England were caught with their pants down by Wales - then left red-faced when they tried to blame the ref.

Eddie Jones’ side missed the chance to put England back on top of the world for the first time since 2004 by losing to opponents they had easily beaten six days earlier.

They instead handed their arch-rivals the world No.1 ranking as Wales knocked New Zealand off the top perch with their 11th straight home win.

And in the process they missed the opportunity to give George Ford and Piers Francis precious game time in alternative half-back positions.

 
George North crosses for the game's only try

Jones described a contest which turned on a moment of English brain freeze as “almost the perfect World Cup prep game for us”.

He then took French ref Pascal Gauzere to task for allowing Wales to take the quick penalty which led to the game’s only try, when there is no law preventing it.

Anthony Watson had just been yellow carded and was making his way off the pitch when man of the match Dan Biggar caught England napping by restarting play for George North to score.

 
Even Billy Vunipola at full throttle could not breach Wales' defence

Jones believed Gauzere should not have allowed it and said “maybe the yellow card should have gone to the referee.

“But you’re not allowed to comment on referees. World Rugby are like Big Brother , they have facial recognition everywhere, you say one word and you’re in trouble.”

The coach’s frustration masked his team’s failure to react quickly enough to the situation - as he and his players later conceded.

 
Dan Biggar delivered another man of the match display against England

“We had to cope with whatever the referee decided was right,” said Jones. “If he wants a variation of the law, we’ve got to be good enough to cope with it.”

Ben Youngs agreed: “As players we have to take the one lesson which is don't switch off when there's a penalty.”

Better to learn lessons in a game of little consequence, of course, than at the World Cup, where there is a good chance these teams will contest a quarter-final.

 
George Ford clears his lines under Welsh pressure

The mind drifted back to 2003 when England made a complete Horlicks of chasing a drop goal winner in a World Cup warm-up game against France but used the lesson to win the final five months later.

After a game in which England failed to score a first half point for the first time in eight years Jamie George conceded: “We were too frantic at times.

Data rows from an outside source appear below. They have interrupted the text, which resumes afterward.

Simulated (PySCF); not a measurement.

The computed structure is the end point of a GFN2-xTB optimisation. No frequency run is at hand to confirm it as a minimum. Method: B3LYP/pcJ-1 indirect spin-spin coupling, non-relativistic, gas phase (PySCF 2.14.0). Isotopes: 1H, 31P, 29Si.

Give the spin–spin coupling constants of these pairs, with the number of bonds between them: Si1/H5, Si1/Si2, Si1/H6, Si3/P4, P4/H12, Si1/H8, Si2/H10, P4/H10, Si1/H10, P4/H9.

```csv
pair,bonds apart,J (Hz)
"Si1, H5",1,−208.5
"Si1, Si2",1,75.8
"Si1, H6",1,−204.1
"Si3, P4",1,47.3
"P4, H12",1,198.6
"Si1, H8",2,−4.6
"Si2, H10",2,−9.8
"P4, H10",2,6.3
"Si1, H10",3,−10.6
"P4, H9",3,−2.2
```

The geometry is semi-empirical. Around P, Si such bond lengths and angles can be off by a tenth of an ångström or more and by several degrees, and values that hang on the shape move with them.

“We learnt the value of discipline. We needed a lesson like that and it’s better to learn that now than in Japan.”

 
French ref Pascal Gauzere lectures the two captains

Another moment of concern came when Willi Heinz left the field for a concussion check in the first half.

Had that been England’s World Cup opener and he failed his HIA, Heinz would be ruled out of their second game four days later.

Given Jones is taking only two scrum-halves that presents a very obvious problem. Yet the coach chose not switch his ‘emergency’ nine to scrum-half to practise.

Eddie Jones claimed to be unperturbed by defeat

Sir Clive Woodward accused him of missing a “huge learning opportunity”, saying: “The whole point of these matches is to get yourself ready for what is to come at the World Cup.

“But England are none the wiser about a few key things after this defeat, especially at 9 and 10.”.

ENGLAND - Pens: Ford 2.

WALES - Try: North. Con: Biggar. Pens: Biggar, Halfpenny.